How Does Solar Impact Property Value

Solar power has demonstrated tremendous growth over the years. 135,000 homes and businesses converted to solar power in the first half of 2015 alone. As this growth continues in the residential sector, questions are raised on how solar impacts property value.

Tangible estimates are available for any number of home improvement projects. Install a new kitchen and you have a pretty good idea what that does to your overall property value.

Realtors have long been able to provide estimates for traditional home improvements; however it still remains unclear what the impact is to value when solar is installed.

Confusion Regarding Solar Impacting Property Value

A number of factors are dictating how solar impacts your property value. The most significant is how you financed the installation. Did you purchase the system outright or was it leased? A second factor impacting value is the limited education many realtors and property assessors have in evaluating green home innovations. Many assessors lack the proper education to assign a value to a system and often list it as negligible.

Economists in California wanted to demystify how much property values were impacted. They identified that systems required an average initial investment of $35,000. It’s important to point out that once subsidies and rebate programs are included, the initial investment dropped to around $21,000. Upon property resale, homeowners were experiencing a bump to property values of $20,000.

A study conducted by the Lawrence Berkley National Laboratory for the Department of Energy (DOE) also conducted an evaluation on the impact to property values. They analyzed the sale of 22,822 homes (3,951 had actual photovoltaic solar panels installed). Their data spanned eight states and a period of over 10-years. Finally, none of the 3,951 homes with solar panels were leased – all were owned systems.

In the end, they concluded that an average sized system would yield an increase of $15,000 to a homeowner’s property value.

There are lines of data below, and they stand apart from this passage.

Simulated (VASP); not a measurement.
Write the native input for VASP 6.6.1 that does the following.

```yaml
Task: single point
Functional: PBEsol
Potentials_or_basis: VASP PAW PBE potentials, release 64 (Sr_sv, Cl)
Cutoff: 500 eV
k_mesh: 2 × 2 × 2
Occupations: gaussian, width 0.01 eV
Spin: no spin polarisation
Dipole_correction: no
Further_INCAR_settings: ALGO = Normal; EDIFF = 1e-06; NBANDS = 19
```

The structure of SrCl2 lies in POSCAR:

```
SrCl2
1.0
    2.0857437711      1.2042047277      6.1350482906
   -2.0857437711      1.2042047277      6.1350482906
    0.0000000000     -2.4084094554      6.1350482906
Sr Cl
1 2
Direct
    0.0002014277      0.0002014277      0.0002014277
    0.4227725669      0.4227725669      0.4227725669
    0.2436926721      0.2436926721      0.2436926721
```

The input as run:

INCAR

Other factors that the DOE study identified included factors that helped to influence property values. Some of those factors included:

  • How affluent is the neighborhood.
  • Size of the home – smaller homes do not typically have solar installations.
  • Saturation of registered Democrats.
  • Higher educated neighborhoods.

Leased Versus Owned Solar Panels

Homeowners have two fundamental choices when financing a solar installation. They can purchase it outright or they can lease it. In a leasing situation, the homeowner pays little or no money up-front. The homeowner goes through a credit approval process with the solar leasing firm. Upon approval, they enter into an agreement with that firm. Agreements are typically for 20 or 25 years. In this agreement, the homeowner does not own the equipment. In the event of any failures the firm is responsible.

Other factors to consider in this arrangement include:

  • The firm is able to substitute the quality of materials as they see fit in the installation process. This does not happen if you purchase the system outright.
  • The leasing agreements typically include an annual increase in lease fees thus diminishing the value of the agreement.
  • If a homeowner sells their home, the purchaser is required to assume the remainder of the agreement. The home purchaser must be approved for the lease agreement as well. If not, all fees for the balance of the lease duration are due upon sale completion. This can up to $20,000 in fees as many homeowners have learned.

The nature of these lease deals are causing home sales to fall through. In some cases, the buyer has no inclination to assume a contract with a company they didn’t select. In others, the buyers just don’t want to deal with the hassle.

Note that this is not about the solar installation. The buyers like the idea of owning a home with alternative energy. The problem is in the leasing agreements and the lack of education for many realtors.

The result of these transactions is that many sellers have to sell their homes well below market value – the Realtors own trade magazine has shown examples that have fallen through or cost the sellers money.

In the case of Fannie Mae, their December 15, 2015 Selling Guide explicitly states the following recommendation to Appraisers:

Solar panels that are leased from or owned by a third party under a power purchase agreement or other similar arrangement are to be considered personal property items and are not included in the appraised value of the property.

There you have it – according to Fannie Mae, lease agreements for solar are not to impact the appraised property value.

Realtor & Appraiser Education

The intrinsic value of solar is the reduced energy costs and independence from utility companies. As a result, these transactions should be fairly simple to navigate as realtors and property appraisers become properly educated.

Simple calculations demonstrating the net savings and the ongoing return on investment to the buyer including the savings expected through the remaining life of the system should be the focus of education in addition to education on how these sustainable solutions provide a benefit to beyond the homeowners.

While it is true that solar installations will depreciate over time as they approach the end of life, the market continues to grossly overstate that rate of depreciation.

Final Assessment – Does Solar Impact Property Value

Now back to our original question – does solar impact property value? Solar installations clearly have an impact to property values. While the data on owned systems indicates that owners should expect a premium in the sale of their home (assuming a useful life of the system and the roof remains), there is much more analysis required on leased solar installations.